Saturday, October 13, 2018

How Not to Crash and Burn (28)

One of the richer veins of wisdom that may be mined throughout Proverbs has to do with wealth: specifically, how to get it, how to keep it, and the dangers of being seen to have too much of it for other people’s tastes.

As Solomon puts it in Ecclesiastes, “Bread is made for laughter, and wine gladdens life, and money answers everything.” Wealth is not the ONLY answer to life’s difficulties, and it’s certainly not the BEST answer, but in nearly every situation (even serious illness), money offers AN answer that those without it cannot allow themselves to even consider.

Without further ado, a sampling from this week’s chapter.

Assorted Proverbs (Proverbs 13:1-25)

The Soul of the Sluggard
“The soul of the sluggard craves and gets nothing,
while the soul of the diligent is richly supplied.”
Here I think it is important to mark the use of the word “soul”. It is perfectly true that “The sluggard craves and gets nothing, while the diligent are richly supplied,” but I don’t think that’s exactly what Solomon is pointing out. He’s not talking about the relatively greater bank balance that accrues from regular hard work, but about how the diligent man and the sluggard feel at the end of the day.

There is genuine satisfaction in being productive that has become tremendously undervalued in our society. As a writer to the New York Times put it back in 1995:
“Whenever government handouts have proliferated, misery follows. This has been most conspicuously true on Indian reservations and in places like American Samoa, where generous welfare benefits have led to despondency, substance abuse and poverty, even among people who technically have enough resources not to be poor.”
Some people think they’d rather have a free ride, but even regular handouts do not fill the hole in the soul that comes from failing to contribute in some way. To put it another way, it is actually being diligent that produces satisfaction, not just the financial reward that comes with diligence.

Now, of course it is possible to be diligent purely out of selfish motives; that sort of mechanistic routine can also leave you empty. But the man or woman whose labor is directed toward a genuinely positive end comes away from even difficult tasks without the sense of futility that often accompanies a day with no shape, structure or purpose.

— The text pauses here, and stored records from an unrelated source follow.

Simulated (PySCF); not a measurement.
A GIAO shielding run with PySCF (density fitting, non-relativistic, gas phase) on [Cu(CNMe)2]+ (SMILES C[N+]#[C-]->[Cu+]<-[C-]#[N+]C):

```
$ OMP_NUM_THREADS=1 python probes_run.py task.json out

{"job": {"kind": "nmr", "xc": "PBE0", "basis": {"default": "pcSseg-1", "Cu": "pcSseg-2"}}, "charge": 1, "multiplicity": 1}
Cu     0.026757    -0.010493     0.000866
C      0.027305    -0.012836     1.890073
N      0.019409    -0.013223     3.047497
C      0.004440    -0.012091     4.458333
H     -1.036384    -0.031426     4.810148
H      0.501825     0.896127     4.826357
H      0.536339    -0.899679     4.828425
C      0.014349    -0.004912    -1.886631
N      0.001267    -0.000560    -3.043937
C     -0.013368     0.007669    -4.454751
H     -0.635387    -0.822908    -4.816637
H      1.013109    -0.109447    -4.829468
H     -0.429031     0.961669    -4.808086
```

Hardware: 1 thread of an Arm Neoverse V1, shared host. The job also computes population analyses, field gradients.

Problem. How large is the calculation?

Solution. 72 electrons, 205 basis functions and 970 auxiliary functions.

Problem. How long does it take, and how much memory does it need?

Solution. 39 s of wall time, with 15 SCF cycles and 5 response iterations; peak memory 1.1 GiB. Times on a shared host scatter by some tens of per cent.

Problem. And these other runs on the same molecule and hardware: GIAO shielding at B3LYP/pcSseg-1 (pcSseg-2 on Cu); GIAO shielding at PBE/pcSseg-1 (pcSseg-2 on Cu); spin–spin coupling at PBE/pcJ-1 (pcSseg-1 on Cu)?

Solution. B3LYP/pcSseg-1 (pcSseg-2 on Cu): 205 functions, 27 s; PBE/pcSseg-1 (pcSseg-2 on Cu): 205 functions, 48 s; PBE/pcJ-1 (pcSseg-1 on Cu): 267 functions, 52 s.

A similar theme is explored in Ecclesiastes: “For to the one who pleases him God has given wisdom and knowledge and joy, but to the sinner he has given the business of gathering and collecting, only to give to one who pleases God.”

It is by the sweat of man’s brow that he eats bread. That’s just how it is. Attempts to circumvent the ordinance of God continue to show poor track records.

From Cravings to Crickets
“The ransom of a man’s life is his wealth,
but a poor man hears no threat.”
My car turned ten recently. I love it because it works just fine while being entirely unobtrusive: every vehicle around it on my street is eminently more stealable than mine. In a neighborhood where cars go missing or get damaged with regularity, that’s no small thing.

Wealth is a problem if you’re inclined to hoard it. A Ferrari is a beautiful thing, but you’d never dare park it anywhere that isn’t locked and monitored 24-7. That’s not cheap. Getting rich is a challenge; staying rich even more so. It has always been that way.

In Solomon’s day, kings lived very well indeed compared to the subjects of their kingdoms, but they spent their lives looking over their shoulders in fear of the competition. The number of rebellions and attempted coups listed in the books of Samuel and Kings is quite astonishing: Absalom, Adonijah, Jeroboam, Zimri, Omri, Jehu, Pekah, Athaliah … on it goes. If you had wealth, power and influence, somebody wanted not just a piece of it but the whole nine yards. Sometimes (as in the case of Omri), it turned out to be the commander of your own army.

Being poor is not the greatest situation in the world, but it carries with it none of the insecurities and hazards of great wealth.

The Value of Incrementalism
“Wealth gained hastily will dwindle,
but whoever gathers little by little will increase it.”
As a life strategy, incrementalism has much to recommend it. Even when Jordan Peterson tells you to do something as trivial as cleaning your room, he recognizes that some people won’t be up to such a daunting task on the first attempt. (If you think this unlikely, ask my mother about my brother’s room when he was a teen.) So Peterson suggests starting small: a little cleaning today, more cleaning tomorrow, an item here and an item there, and before you know it, voila! A transformed life.

The acquisition of wealth may be approached the same way, and if incrementalism is not the most appealing strategy to those with low time preferences, it is certainly the approach most likely to succeed. The average man cannot reasonably anticipate a sudden shower of inheritance money, an oil strike in the backyard or a huge payoff from day trading.

The value of putting a little away regularly is this: it teaches you how difficult it is to accumulate large sums, and therefore the importance of not spending money wastefully. My son spent two years sweating in a local factory at near-minimum wage. He came home daily looking like he’d been ridden hard and put away wet. But in those two years, he socked away more than $20,000. Why? Because he couldn’t bear to thoughtlessly fritter away something he paid a physical price to acquire.

On the other hand, there is nothing easier than spending someone else’s money, which is why I recommend making your children work for at least a year before sending them off to university or college. Kids with no skin in the game tend to spend extravagantly and appreciate nothing, whereas many of those with work experience quickly grasp the necessity of managing their assets shrewdly.

The credit card companies operate on the same principle: they hand young people huge credit limits they haven’t earned and can’t manage. Few kids a year out of high school grasp how quickly compound interest on accumulated debt can bury them and their future, but the scam depends on the carefully fostered illusion that the mounting bill is really someone else’s problem and that any looming crisis can be addressed by just borrowing a little bit more.

In some ways, little has changed since Solomon’s day.